Situated near Egypt’s border, Eilat is Israel’s southernmost city. Driving there from Tel Aviv will take around four hours, as will the journey from Jerusalem.
There are also several means of public transportation: from Tel Aviv’s Central Bus Station, there are frequent direct buses to Eilat (up to six hours) that you need to book in advance.
You can also fly from Tel Aviv’s domestic Sde Dov Airport and from Ben Gurion Airport to Eilat’s Ovda Airport using Arkia and Israir airlines (flight time is under an hour). Moreover, Ryanair recently announced the launch of 15 new flight routes to Eilat from European cities, making Eilat more accessible than ever for budget travellers!
Eilat is home to a magical underwater universe with 250 coral species and over 1,200 species of fish. Some creatures you can expect to see, according to the reputable PADI diving organisation, are turtles, rays, clownfish, butterflyfish, parrotfish, lionfish, scorpionfish, frogfish, sea snakes, barracuda, triggerfish, moray eels, octopus, dolphin and, if you’re lucky (or unlucky), the odd whale shark in summer.

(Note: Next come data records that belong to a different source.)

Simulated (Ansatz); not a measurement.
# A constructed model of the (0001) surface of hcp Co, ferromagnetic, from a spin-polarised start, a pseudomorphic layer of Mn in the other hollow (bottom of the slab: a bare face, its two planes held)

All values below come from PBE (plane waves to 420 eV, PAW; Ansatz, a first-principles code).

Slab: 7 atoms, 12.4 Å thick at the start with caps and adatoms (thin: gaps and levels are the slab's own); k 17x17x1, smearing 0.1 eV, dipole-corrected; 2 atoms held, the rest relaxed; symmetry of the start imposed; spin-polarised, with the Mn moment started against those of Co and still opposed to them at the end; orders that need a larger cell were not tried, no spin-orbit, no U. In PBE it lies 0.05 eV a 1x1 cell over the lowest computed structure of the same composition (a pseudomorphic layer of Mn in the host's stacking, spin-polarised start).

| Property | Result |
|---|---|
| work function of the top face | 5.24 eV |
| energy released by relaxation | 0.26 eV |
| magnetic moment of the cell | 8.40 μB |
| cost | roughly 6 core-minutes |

Diving in Eilat is suitable for both beginners and experienced divers as sea and weather conditions are great nearly all year long. In summer (June to August), it is almost unbearably hot and very busy in Eilat – the best time to visit is in September or October when it is slightly cooler and less crowded, while the sea remains pleasantly warm.
Coral Beach Nature Reserve
This beautiful reserve that stretches over one kilometre is the most popular in Eilat for diving and snorkelling. Home to dazzling coral formations and equally impressive sea life, it is breathtaking to explore. Look out for two spectacular rocks, known as Joshua and Moses, which are microcosms of the biodiversity that exists in the Red Sea. Located in the southern end of the reserve, the Japanese Gardens are one of the most beautiful underwater areas to explore, largely due to its heavy protection: no more than 32 divers can enter its shallow and deep waters per day.
This 14-metre deep diving spot gets its name from the hundreds of sand eels who rear their heads and bodies up from the seabed, which makes for quite a sight!
The Satil wreck
Eilat’s most popular underwater wreck, the satil is a large missile ship around 30 metres deep. You can swim along the bridge, the engine room and the missile launching area, while getting up close with the various species of lionfish found inside.
Undoubtedly one of the most magical experiences visitors can have in Israel, the diving centre at the Dolphin Reef allows you to dive alongside Eilat’s dolphin population in their natural habitat.
There are a plethora of diving clubs to choose from. Some of the best include Shulamit’s Eilat Diving Adventures, who offer daily diving tours and PADI diving courses in small groups; Red Sea Lucky Divers, one of the oldest companies in Eilat that has certified over thirty thousand divers and offers introductory diving tours and PADI courses and Israel Dive, who offer diving courses for all abilities and introductory dives led by Yaniv Mizrahi, a highly regarded and experienced instructor.
Eilat isn’t just popular for its scuba diving. It’s worth heading down to the Coral Beach Underwater Observatory to explore the wondrous sea life of the Red Sea from within its large glass windows. Just 20 minutes from the city lie the Eilat Mountains, home to some of the country’s most spectacular hiking trails and the famous Red Canyon.
Also nearby is Timna Park, another one of the most popular attractions in the Negev Desert, where you’ll find rock formations you’ll have trouble believing are naturally formed (they are!), in addition to the oldest copper mine ever found in human history. If you’re feeling particularly adventurous, cross the border into Jordan to visit Petra (a car journey of around two and a half hours) and be mesmerized by its world-famous archaeological sites.